JLO
JLO

Reputation: 3

Parsing multiple XML attribute values and appending to a dataframe/list

I'm currently trying to parse some XML (XML added at end of question) in Python to get the value of multiple attributes. The end goal is being able to flag, first if there is an attribute and then the value of that attribute. I then combine that with the column header to identify that column has an attribute (as not all will).

Imports are as follows:

#---import libraries
import xlwings as xw #---lib to do most of the excel steps
import pandas as pd #---lib to read csv file
import openpyxl as xl #---lib to convert csv to xls
import os #---lib to extract filename for input and folder movement
from datetime import datetime
import xml.etree.ElementTree as Etree

Using the below code I can see which fields have an attribute and then add the text 'custom' to the head.

for elem in tree.iter():
    if bool(elem.attrib):
        ea = str(elem.attrib)
        B.update({elem.tag + " (Custom)": ea})
        A.append(B) # appending B to list

    else:
        B.update({elem.tag: elem.attrib})
        A.append(B) # appending B to list

The result when printing is as follows.

  company department employee name job      salary (Custom)
0      {}         {}       {}   {}  {}  {'datatype': 'int'}

Now this works when there is only one, however I need to be able to achieve a similar result when there is multiple attributes, the example I am working on has two ("custom" and "datatype"). So I need to get both and then add them to what is ultimately the columns in my dataframe / list.
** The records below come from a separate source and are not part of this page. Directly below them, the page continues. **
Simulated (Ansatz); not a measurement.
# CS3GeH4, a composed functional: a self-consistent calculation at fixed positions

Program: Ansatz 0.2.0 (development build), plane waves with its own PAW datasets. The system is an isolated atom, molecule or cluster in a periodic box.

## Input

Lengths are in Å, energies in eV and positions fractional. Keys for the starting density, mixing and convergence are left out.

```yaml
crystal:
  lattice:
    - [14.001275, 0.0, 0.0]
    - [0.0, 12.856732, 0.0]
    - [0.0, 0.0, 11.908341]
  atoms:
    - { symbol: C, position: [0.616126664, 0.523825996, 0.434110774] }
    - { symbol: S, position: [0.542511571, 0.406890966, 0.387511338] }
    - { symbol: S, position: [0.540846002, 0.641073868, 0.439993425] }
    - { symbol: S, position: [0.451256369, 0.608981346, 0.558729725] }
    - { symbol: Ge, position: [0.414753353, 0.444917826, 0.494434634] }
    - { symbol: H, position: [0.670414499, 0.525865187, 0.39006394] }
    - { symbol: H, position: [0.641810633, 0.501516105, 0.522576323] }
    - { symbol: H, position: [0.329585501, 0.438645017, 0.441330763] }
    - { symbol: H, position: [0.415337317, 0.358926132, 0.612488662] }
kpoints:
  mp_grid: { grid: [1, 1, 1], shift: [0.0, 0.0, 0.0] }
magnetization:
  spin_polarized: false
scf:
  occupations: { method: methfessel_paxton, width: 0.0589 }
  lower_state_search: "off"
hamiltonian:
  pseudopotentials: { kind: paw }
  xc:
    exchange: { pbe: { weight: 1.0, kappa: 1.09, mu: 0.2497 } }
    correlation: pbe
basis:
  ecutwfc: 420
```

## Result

An example might look like:

Job [string] Salary (custom)[int]
Cell 1 Cell 2

The data below the headers isn't important to me, as from here I will pull only the headers into a new master excel document to create what will ultimately become a sort of report definition / data dictionary where I can parse the XML files of all the reports used across an organisation.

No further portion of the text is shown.